Saturday, May 11, 2013

Hair Identity.

Since the big cut, I've been thinking a lot about hair and how it defines us (especially in Western culture). Once I had my short hair, I began thinking about how hair can create a persona for us, and make us seem like someone on the outside who we may or may not be inside.
I've had dozens of friends and family-members compliment me on the new hairstyle, so that's helped to reinforce my own happiness with it, but ONE person doesn't like it, and his name rhymes with Shmalex. My own beau of 3.5 years does NOT like short hair, people. He says that my new hairstyle gives me a new persona and a new attitude in a way; somehow it seems to say to him "I'm a strong independent woman and I don't need a man OR hair!" Alex is very pro women's rights and he's not being anti-feminist, but this attitude makes HIM feel un-needed. Somehow having long hair made me seem more girl-friendy. 

I do wish Alex didn't feel this way, but I actually understand what he's saying. Our hairstyles say who we are. I had a friend in one of my classes who started off the semester with brown hair, and mid-way through she went back to her natural blonde. Suddenly she was a whole new person! I realized how much the blonde suited her though--this showed who she really was. I also have a blog-friend who rocks a very short hairstyle (shorter than mine!). I've never met her in person but the first images I saw of her were with her short, pixie-cropped hair. To me, this defined her as edgy, and combined with her yogini status, totally rad clothes and art major, I saw her as very cool, hipster, artsy, and creative. However, when I looked back through her old photos and saw her with elbow-length hair, she appeared to be a totally different person, though she was of course the same inside. 
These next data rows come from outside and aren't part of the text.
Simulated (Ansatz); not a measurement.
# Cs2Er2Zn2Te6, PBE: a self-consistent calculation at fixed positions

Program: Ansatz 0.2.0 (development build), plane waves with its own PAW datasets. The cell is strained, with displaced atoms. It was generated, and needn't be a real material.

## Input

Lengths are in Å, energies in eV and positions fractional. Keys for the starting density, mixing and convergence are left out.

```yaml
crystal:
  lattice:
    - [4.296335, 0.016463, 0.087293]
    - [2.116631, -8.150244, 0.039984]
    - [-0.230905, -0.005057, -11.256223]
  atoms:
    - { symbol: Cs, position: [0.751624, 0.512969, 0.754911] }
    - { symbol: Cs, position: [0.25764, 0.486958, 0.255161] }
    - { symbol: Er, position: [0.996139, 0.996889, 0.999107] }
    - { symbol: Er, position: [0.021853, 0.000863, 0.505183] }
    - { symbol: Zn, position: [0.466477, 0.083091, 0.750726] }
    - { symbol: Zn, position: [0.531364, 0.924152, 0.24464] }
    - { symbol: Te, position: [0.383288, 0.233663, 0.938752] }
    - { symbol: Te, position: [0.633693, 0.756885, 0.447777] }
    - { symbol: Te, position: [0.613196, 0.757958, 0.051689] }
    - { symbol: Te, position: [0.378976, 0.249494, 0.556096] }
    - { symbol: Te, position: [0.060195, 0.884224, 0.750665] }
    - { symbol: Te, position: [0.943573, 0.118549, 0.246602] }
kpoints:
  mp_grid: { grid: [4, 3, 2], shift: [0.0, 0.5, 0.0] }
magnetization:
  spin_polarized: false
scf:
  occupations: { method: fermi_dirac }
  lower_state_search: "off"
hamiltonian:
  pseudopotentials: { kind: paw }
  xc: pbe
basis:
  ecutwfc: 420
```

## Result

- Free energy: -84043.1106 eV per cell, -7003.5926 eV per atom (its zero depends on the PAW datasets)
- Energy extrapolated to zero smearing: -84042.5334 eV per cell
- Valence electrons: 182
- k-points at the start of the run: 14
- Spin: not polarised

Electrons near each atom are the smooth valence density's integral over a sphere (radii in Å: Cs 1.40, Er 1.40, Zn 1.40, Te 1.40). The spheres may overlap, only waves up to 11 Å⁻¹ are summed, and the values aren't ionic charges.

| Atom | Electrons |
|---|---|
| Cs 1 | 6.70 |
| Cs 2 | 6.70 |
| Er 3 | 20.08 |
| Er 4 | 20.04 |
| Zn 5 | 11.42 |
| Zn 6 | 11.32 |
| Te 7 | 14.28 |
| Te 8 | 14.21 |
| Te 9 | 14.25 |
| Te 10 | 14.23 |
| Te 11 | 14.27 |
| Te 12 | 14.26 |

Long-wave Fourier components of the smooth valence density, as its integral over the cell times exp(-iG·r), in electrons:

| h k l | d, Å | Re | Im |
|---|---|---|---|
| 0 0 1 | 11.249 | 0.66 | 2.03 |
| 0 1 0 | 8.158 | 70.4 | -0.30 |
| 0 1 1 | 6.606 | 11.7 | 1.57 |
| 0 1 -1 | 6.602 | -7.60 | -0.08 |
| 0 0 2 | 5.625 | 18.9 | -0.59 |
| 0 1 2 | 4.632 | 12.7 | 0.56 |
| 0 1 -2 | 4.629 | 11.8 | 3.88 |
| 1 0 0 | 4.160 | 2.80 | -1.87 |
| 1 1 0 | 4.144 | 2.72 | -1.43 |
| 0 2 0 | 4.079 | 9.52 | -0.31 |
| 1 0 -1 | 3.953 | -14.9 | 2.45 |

I went to "work" yesterday to sign some paperwork and submit some documents before my first day, which is on Monday. I waltzed in with a very professional business outfit on and my newly cropped haircut. I think I probably looked a lot more "together" than if I had come in with my long-mermaid curls, which would have still been dripping wet and frizzy from the shower I'd taken 45-minutes before. Instead I came in and was fresh, springy, and certainly youthful, but professional-looking. I think I laid down a different impression. And I would give an even more different impression if I'd come in with pink highlights, or even if I'd come in with red hair or with a pixie-cut. I think we are who we are perceived to be, or we become that. So in that way, our hairstyle (among other things) can inspire us, define us, and maybe in some small ways create us. I guess this fact is part of the underlying reason why I want to donate to PBL. I want all women (regardless of their battles) to be able to define themselves how they want to with their hair.